A case of betraying government for her country by Richard Jones


A look at Official Secrets (MA 15+)

Every now and then we go to a movie not expecting all that much, but certainly hoping to be entertained. Such was the case with Official Secrets.

Yet it turned out to be a clinker of a movie, set not so long ago – back in 2003 – and based on fact. A fact of the official secrets kind and a disclosure to the press, much like the outpourings of famous Washington whistleblower ‘Deep Throat’ from the Nixon presidential era which led to the subsequent impeachment over the Watergate scandal.

In this Gavin Hood-directed thriller Keira Knightley plays real-life Katharine Gun from the British Government’s Communications Headquarters based at Cheltenham in the UK’s west. A translator from Mandarin into English, she leaked to the press a classified e-mail unravelling the Tony Blair government’s reason for going to war with Iraq. Put simply, Blair’s Foreign Minister had advocated spying on members of the UN Security Council who were wavering in their commitment to all-out conflict with the Saddam Hussein regime. Britain was determined to force through the resolution to go to war.

We see Gun sitting at home with her cuddly Turkish Kurd husband Yasar (Adam Bakri), shouting at the televison as various BBC and ITV commentators detail why British troops could soon be sent into Iraq. Gun is tipped over the edge when she receives an e-mail from a top US official at the National Security Authority. This is the very secret and almost impossible-to-contact Frank Koza. We never see him but eventually a dedicated core of journalists try to speak with him on the phone.

The Koza e-mail exhorts Gun to dig out dirty personal details on some of the UN-based objectors to the proposed Iraq War.

Gun consults with a friend, retired from public life, who had organised huge protests against entering an on-ground war with the Hussein regime. After discussions at the friend’s farm eventually Gun decides to print out, photocopy the Koza instruction and snail mail it to London’s The Observer newspaper. This turns out to be a momentous Page 1 scoop for The Observer’s investigative reporter Martin Bright (Matt Smith) which leads to a massive investigation at GCHQ.

After an initial consultation, where she protests her innocence, Gun’s courage and righteous indignation win out.

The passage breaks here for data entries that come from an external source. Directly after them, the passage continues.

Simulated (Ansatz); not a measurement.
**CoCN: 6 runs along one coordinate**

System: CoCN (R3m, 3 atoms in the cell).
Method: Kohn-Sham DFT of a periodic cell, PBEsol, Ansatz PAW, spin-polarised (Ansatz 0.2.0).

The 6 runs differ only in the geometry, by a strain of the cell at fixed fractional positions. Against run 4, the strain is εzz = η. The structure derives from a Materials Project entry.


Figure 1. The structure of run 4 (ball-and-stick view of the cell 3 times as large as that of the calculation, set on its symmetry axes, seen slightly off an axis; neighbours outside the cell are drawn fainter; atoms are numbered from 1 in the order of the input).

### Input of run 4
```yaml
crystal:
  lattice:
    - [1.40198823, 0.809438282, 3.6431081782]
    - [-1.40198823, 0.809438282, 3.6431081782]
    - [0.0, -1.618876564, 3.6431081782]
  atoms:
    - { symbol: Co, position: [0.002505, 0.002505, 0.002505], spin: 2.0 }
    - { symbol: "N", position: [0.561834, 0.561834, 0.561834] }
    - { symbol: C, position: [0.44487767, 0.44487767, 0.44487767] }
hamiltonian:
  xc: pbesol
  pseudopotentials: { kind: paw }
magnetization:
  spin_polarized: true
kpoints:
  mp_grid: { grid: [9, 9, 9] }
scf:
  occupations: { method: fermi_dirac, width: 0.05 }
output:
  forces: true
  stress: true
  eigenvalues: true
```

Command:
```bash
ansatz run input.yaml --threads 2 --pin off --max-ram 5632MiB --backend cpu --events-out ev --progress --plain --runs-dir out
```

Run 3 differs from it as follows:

She admits to the chief interrogator that it was she who had leaked the e-mail, an admission which pushes Gun’s husband to the top of the soon-to-be-deported queue. The now delisted British Intelligence Officer rushes to the airport and manages to convince the airport security officers to release her husband, moments before he boards the Turkey-bound plane. But how is she to defend the impending charge of breaking the Official Secrets Act?

Enter crack barrister Ben Emmerson (Ralph Fiennes). He takes up Gun’s case and even has weekend head-to-heads with the Chief Prosecutor on beach fishing excursions. Emmerson is a human rights lawyer with a big reputation. He lays bare the ramifications of her legal plight to Gun, but pledges to support her to the hilt. Imagine Emmerson’s and Gun’s disbelief in court when the prosecution decides to drop the case. The presiding judge, who not only appears baffled but close to boiling rage, tells Gun she has no case to answer and stands her down from the dock as a free woman.   

Postscript: Gun has worked only intermittently since her acquittal. She and her husband have a soon-to-be-teenage daughter and she spends a fair bit of time in Turkey.